Sheet Pan Greek Chicken with Roasted Tomatoes & Potatoes
Sheet Pan Greek with Roasted Tomatoes & Potatoes
It's fall ya'll! Now it is totally appropriate to turn on that oven and get roasting. This sheet pan dinner is the perfect weeknight dinner (feeds about 4) and also usually prepares leftovers for the next day. Enjoy!
- 1 small yellow onion, chopped in 1 inch pieces
- 3-4 boneless chicken breasts, skin on or off
- 12 small baby potatoes, (we like this red and fingerling mix)
- 3 cloves garlic, peeled and halved
- 16 grape or cherry tomatoes, whole
- 1 tsp red pepper flakes
- 1 tsp dried oregano
- 2 tbsp olive oil
- 1 cup pitted Kalamata olives
- 1 cup feta cheese, crumbled
- handful of freshly chopped Italian parlsey
- kosher salt & fresh ground pepper
1. Preheat oven to 450ºF. Line sheet pan with foil.
2. Slice the onion and quarter and cut potatoes into quarters. Combine the sliced onion, garlic, tomatoes, and potatoes directly on sheet pan, then sprinkle with salt, pepper, red pepper flakes and oregano. Toss together with 2 tablespoon olive oil.
3. Spread out the potatoes, tomatoes and onion in an even layer. Bake for 15 minutes. You are roasting just the veggies here since potatoes take a bit longer to roast.

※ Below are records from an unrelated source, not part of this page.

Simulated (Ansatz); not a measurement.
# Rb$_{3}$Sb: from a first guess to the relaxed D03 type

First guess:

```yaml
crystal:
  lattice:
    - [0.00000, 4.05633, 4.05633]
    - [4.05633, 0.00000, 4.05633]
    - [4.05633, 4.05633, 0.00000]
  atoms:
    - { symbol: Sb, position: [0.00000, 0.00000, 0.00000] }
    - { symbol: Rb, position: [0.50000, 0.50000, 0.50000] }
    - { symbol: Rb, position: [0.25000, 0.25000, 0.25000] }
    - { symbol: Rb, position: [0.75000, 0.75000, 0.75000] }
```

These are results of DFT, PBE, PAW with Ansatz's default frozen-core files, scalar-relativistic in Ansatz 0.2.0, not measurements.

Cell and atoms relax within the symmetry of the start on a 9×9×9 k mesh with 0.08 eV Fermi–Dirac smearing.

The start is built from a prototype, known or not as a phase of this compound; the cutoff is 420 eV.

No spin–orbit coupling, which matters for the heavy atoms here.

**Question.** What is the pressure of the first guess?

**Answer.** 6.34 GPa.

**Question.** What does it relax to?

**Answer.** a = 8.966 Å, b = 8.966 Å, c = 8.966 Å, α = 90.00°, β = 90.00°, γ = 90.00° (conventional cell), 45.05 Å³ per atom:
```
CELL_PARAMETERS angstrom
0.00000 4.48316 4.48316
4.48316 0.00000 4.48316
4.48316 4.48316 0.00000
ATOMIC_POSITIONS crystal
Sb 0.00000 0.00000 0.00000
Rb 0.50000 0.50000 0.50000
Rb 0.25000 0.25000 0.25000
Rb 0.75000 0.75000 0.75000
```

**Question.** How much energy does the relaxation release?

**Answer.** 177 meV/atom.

4. Meanwhile, season chicken on both sides with salt and pepper. When the 15 minutes have passed, take the sheet pan out of the oven and flip some of the potatoes so they brown on all sides.
5. Reduce the oven temperature to 350ºF. Add seasoned chicken breasts to the baking sheet of veggies. I arranged the breasts to be nuzzled in between the veggies. Bake for an additional 20-30 minutes (depending on thickness of breasts). I flipped the chicken breasts at the 15 minute point.
6. To serve, place chicken breast and veggies on plate. Garnish with olives and crumbled feta on top. Fresh parsley would also be great sprinkled on top.